And for that, the fans have rewarded him in ways that defy the conventional wisdom down on Music Row. He can now headline. He runs three buses. He has a home behind a gate where the-tour-of-the-stars- homes buses pull up on a regular. But mostly, when he flashes that smile that is pure good and good ole boy, they see themselves celebrated by one of their own.
Standing at the jukebox, figuring to drop the quarter in my pocket into the machine and play "You Had Me From Hello," the song that provided my first Chesney humiliation, a young kid 19 or 20 walked up. "You go to the show?" he asked
"The Kenny Chesney show down at the arena…"
"Oh, yeah," I say, shifting my weight. Looking into this face that's so wide-open, so filled with hope and happiness, aglow in the beam that is New Year's Eve, a bunch of unruly dark hair pushed under a ball cap, shirt tail hanging out and just a bit too much girth to probably get any of the really pretty girls, there was a connection he was trying to make.
"How was it?"
"Real good. You go?"
"No, but my friends did."

There were six kids squeezed into a booth meant for four, with a chair on the end for my new friend. They were all American-looking kids, shining faces, freshly scrubbed, pupils just the tiniest bit dilated from celebrating the end of the year.
"Uhm, did you go backstage?"
What an odd question, I couldn't help thinking.
"Yes, why would you ask?"
"Well, I saw your pass said ALL ACCESS…"

In my exhaustion, I'd forgotten to take my laminate off. And there it was big as Dallas, hanging off my coat. Smiling the wan smile of the busted, I nodded.
"How come you got to go backstage?"

You'd've thought it was Valhalla. But for the people who don't understand that backstage is mostly a drab concrete warren for the functionaries, there is a sense that it's the return of Sodom and Gomorrah. Partypartyparty at a level mere mortals could not comprehend -- a bacchanal of every excess known to man. A veritable flesh buffet of willing groupies, a bevy of babes and famous people wiggling about in demi-clad states ingesting champagne, cocaine and whatever else suits them.

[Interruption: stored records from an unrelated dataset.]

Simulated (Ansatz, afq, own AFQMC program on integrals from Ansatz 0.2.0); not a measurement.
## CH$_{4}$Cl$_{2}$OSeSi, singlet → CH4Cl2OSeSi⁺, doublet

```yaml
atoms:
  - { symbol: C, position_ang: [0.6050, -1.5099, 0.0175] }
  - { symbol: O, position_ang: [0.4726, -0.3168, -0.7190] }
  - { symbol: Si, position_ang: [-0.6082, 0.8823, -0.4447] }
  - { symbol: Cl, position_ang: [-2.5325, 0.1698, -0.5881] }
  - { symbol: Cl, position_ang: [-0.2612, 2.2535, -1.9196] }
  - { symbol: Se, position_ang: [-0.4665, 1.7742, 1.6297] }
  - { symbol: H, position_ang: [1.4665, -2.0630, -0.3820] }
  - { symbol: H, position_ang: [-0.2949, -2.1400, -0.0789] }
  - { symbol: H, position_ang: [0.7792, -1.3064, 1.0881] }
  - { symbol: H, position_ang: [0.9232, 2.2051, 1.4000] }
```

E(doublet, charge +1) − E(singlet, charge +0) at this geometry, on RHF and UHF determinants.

I hate being the pin in the bubble.
"I work with Kenny…"
"You… work with him? You KNOW him?! What do you do…"
It's a question you get, though not normally with quite this degree of enthusiasm.
I explain my function. He yells to his friends, "She KNOWS him."
And then he invites me to come talk to his friends."
"He rocked, man. He just rules…"

So it went for a bit, the big throwdown. A bunch of sparkling-eyed merry young adults who can still throw it all to the wind with complete abandon. They were so classically all the things this country wants to believe it's young people are, it was hard to believe. And they were so excited about their big new year's eve.

"Where were you sitting?" I ask, knowing proximity can be a factor.
"Third tier, man, and there were these old people who were telling us to be quiet."
With that, they all started laughing. They'd come to have a good time, to party, to ring in the new year with their main man -- and no one, gray haired or otherwise, was going to stop them. And rocking the cheap seats isn't an easy thing to do.
It was one of those moments where you don't even think about what to do.
"You guys wanna talk to him?" I ask, reaching for my cell phone.
"Really…" uttered in sextuple tones of wonder."
"Well, let's see if we can find him. He may not have his cell on -- and he may not be home yet, either. He was actually pretty sick yesterday, so he may just have decided to sleep on his bus."
"Hell, yeah, we wanna talk to him."
"Okay then, let's see how we do."
It was New Year's morning. Of course there was no answer anywhere. But that didn't mean we didn't leave a message. I passed my phone over to the one who seemed the most eager, another young guy in ball cap and let him ramble.
His friends all muttered their approval -- and he rapped for a good 60 seconds.

My first call of New Year's Day was my mother seeing how my night was.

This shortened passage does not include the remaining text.